The US Cybersecurity and Infrastructure Security Agency has added CVE-2008-4128, a cross-site request forgery vulnerability in Cisco IOS, to its Known Exploited Vulnerabilities catalogue based on evidence of active exploitation. CISA reports that the vulnerability, originally disclosed in 2008, allows attackers to perform unauthorised actions on behalf of authenticated users by tricking them into visiting a malicious website or clicking a crafted link. The addition to the KEV catalogue indicates that threat actors are actively exploiting this 18-year-old flaw in environments where Cisco IOS devices have not been patched or replaced. CISA requires US federal agencies to address KEV-listed vulnerabilities within specified timeframes, and the catalogue is widely used by UK and international organisations as a prioritisation tool for vulnerability management.

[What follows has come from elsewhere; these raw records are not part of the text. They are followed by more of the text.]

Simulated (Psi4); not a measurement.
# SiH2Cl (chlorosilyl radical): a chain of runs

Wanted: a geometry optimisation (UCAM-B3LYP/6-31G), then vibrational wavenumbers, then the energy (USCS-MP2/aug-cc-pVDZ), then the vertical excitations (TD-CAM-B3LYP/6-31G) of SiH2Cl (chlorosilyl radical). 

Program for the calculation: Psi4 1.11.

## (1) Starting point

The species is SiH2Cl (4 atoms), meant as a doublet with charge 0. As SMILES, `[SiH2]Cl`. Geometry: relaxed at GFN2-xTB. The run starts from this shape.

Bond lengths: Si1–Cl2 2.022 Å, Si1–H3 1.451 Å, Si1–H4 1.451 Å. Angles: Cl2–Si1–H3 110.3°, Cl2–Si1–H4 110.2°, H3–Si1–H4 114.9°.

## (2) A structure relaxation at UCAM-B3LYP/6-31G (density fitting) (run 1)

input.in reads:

Why this matters for UK organisations

For UK businesses, the continued exploitation of vulnerabilities from 2008 highlights the operational reality that legacy network infrastructure often remains in production far longer than originally intended, and patching cycles for network devices can lag significantly behind endpoint and server patching. Cisco IOS devices are widely deployed in UK enterprise networks, and many organisations continue to operate older hardware that may no longer receive vendor support. The risk is that attackers can exploit these devices to gain initial access, establish persistence, or move laterally within the network. The fact that CISA has added this vulnerability to the KEV catalogue nearly two decades after disclosure suggests that it remains a viable attack vector in real-world environments, likely because organisations have not prioritised network device patching or have assumed that older vulnerabilities are no longer relevant. This is a reminder that attackers do not only target the latest vulnerabilities, they also target the gaps in patching and asset management that allow older flaws to remain exploitable. The KEV catalogue is a useful resource for UK organisations because it identifies vulnerabilities that are being actively exploited in the wild, helping security teams prioritise remediation efforts based on real-world threat activity rather than theoretical risk scores alone.

What to review

UK organisations should review the age and patch status of network infrastructure, particularly routers, switches, and firewalls. Many organisations focus patching efforts on servers and endpoints but treat network devices as stable infrastructure that rarely changes. Ensuring that network devices are inventoried, that their firmware versions are known, and that a process exists to apply security updates or replace unsupported hardware is a foundational control that should be verified regularly. Where devices cannot be patched, organisations should consider whether compensating controls such as network segmentation, access restrictions, or replacement are appropriate. The CISA KEV catalogue should be reviewed regularly as part of vulnerability management processes, and organisations should consider whether the vulnerabilities listed are present in their own environments. For Cisco IOS devices specifically, organisations should verify that devices are running supported firmware versions, that management interfaces are not exposed to untrusted networks, and that access controls are in place to prevent unauthorised configuration changes. This is an area where asset management, configuration management, and vulnerability management processes need to work together to ensure that network infrastructure is maintained to the same standard as other parts of the IT estate.